Tuesday, July 22, 2008

i need to sell those.

thus

and thus i refrain.*

* postscript: correction. it should be, thus i relinquish all responsibility. this is the time when i simply rely on Christ.

Monday, July 21, 2008

pattern?

it seems to start out like this.

i meet chap (or chap meets me, depending on how you want to look at it), we go hang out, chap falls headoverheels in love, i step in it, i resist, i get charmed then we get together -

all is rosy for a while, then somehow something happens along the way and we break up.


so many examples of that happening, even when i thought i've found the perfect person for me. i am wary.

i am so very wary now that i know i can be fooled. thus i resist.

he made my face burn

gosh. this is the first time in a long time that someone's made my face burn.

i was recounting via sms how my day squeaked by on my wheel of limited spokes (referring to how little i realise i know about the nature of my job) while having a headache at the same time as a result of running around like a headless chicken in places that were positively crawling with police and dignitaries alike. same thing with CIDs in suits.

but i digress.

so yes, he made my face burn. possibly because my guard was down, because i was tired and stressed when the sms popped in - but whatever it was it made my face burn.

simply by saying ”好想你哦“*


"i miss you so" in chinese

Sunday, July 20, 2008

love?

i... think i'm in love. no, no relationship, still single - though i think i might be falling in love and i'm resisting it.

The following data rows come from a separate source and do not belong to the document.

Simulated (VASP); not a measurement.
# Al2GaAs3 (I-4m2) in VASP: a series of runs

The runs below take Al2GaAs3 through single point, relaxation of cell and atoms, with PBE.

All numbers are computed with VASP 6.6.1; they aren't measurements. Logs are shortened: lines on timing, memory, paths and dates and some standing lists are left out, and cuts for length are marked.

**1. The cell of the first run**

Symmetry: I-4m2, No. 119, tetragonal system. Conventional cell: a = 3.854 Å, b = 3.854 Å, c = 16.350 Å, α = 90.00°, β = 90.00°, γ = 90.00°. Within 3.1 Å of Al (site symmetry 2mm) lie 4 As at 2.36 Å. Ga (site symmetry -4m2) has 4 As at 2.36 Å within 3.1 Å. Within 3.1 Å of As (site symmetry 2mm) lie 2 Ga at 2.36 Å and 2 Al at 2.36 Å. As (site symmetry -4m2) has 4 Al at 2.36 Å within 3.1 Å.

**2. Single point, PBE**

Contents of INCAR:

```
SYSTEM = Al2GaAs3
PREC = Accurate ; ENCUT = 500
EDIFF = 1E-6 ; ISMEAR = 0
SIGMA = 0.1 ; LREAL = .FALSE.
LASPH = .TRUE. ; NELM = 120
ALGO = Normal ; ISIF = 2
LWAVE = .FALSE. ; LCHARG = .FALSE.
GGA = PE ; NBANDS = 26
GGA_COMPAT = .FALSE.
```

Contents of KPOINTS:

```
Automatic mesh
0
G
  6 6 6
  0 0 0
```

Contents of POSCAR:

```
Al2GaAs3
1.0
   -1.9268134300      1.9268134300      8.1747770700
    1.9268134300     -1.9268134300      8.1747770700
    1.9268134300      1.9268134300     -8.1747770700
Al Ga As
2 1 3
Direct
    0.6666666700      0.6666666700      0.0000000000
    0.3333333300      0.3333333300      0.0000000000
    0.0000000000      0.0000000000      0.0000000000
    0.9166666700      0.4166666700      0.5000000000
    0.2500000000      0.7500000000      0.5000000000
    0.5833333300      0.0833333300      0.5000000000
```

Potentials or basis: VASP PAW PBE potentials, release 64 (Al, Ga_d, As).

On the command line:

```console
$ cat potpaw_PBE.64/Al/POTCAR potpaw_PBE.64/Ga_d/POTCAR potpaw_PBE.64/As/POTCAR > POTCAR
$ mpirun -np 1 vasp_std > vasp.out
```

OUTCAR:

natural reaction to every love affair i've been in; resisting it right now. commitment phobia setting in: wanting it but not having any of it.


july. and i meet someone who brings me joy in july.

Sad Panda

dating

i guess this is what they call dating.

it be casual fun.

Thursday, July 17, 2008

sing

and i know that this is the life i wanted.

i sang. on stage. impromptu. and loved it. loved them.



this is the life i want. the life i wanted, the life i still want.

and that's it. amen.

Sunday, July 13, 2008

church

i went to church today, and had myself prayed over by the pastor... i wept.

again, not much reason to weep other than having to spend time sweating it out in the heat then not being able to tell stinky people off during church - because i might be smelling just like them.

the poor pastor got concerned and told me to "don't keep it all inside".. ^^'


i wanted to tell him i'm alright but he probably wouldn't have believed me, as i... er, really wept. hm.

i felt cleansed though, after service. emotionally and spiritually cleansed, if you will, and i felt better. cleaner, even - so it's all good. :)))


praise be to Lord. happy.

two gentlemen

it seems that i had been in the company of two gentlemen this evening - one of whom is chivalrous enough to open car doors for me. that, i'm glad to announce, is proof that chivalry is very much alive and that youth is not always an indication of maturity.

most of the time yes, but not all of the time i'm glad to report. for now at least, i hope he can keep that statement with him. :)


good, good. there is hope for womenkind. haha

Thursday, July 10, 2008

Sunday, July 06, 2008

end of part one

well, the pageant's over - i was a finalist - and i slept till 8:30pm the next day. i've never felt so roundly satisfied, so pleased.

i didn't win any crowns, but boy was i glad that jenn and jas were there that day. the whole world could've been missing, but their presence made it all alright. i realise that these two people are still two of the most important people in my life. :)


i love you, babes. i feel very very blessed by God that i should have you two in my life. thank you, for being with me.

thank You, for giving me these two lovely friends.

Wednesday, July 02, 2008

gladness

at times like this i am so very glad that i have friends whom i call, sincerely, friends. jenn, jas, tammie et al.

the indescribable connection and well-being that i feel right now is... wow. if i were there with you, each one of you, i will hold your hand and squeeze it and tell you that i'm glad i'm there with you.

the heart, the heart!

the heart doesn't race for that someone anymore, to which i'm glad. basically that means i'm pretty much cool about most things, even when it comes to being on stage right now.

a certain clarissa is right: the stage fright wears off and suddenly, i shine. this i one of the best times of my life! rehearsals, friends, learning, laughs. i love it!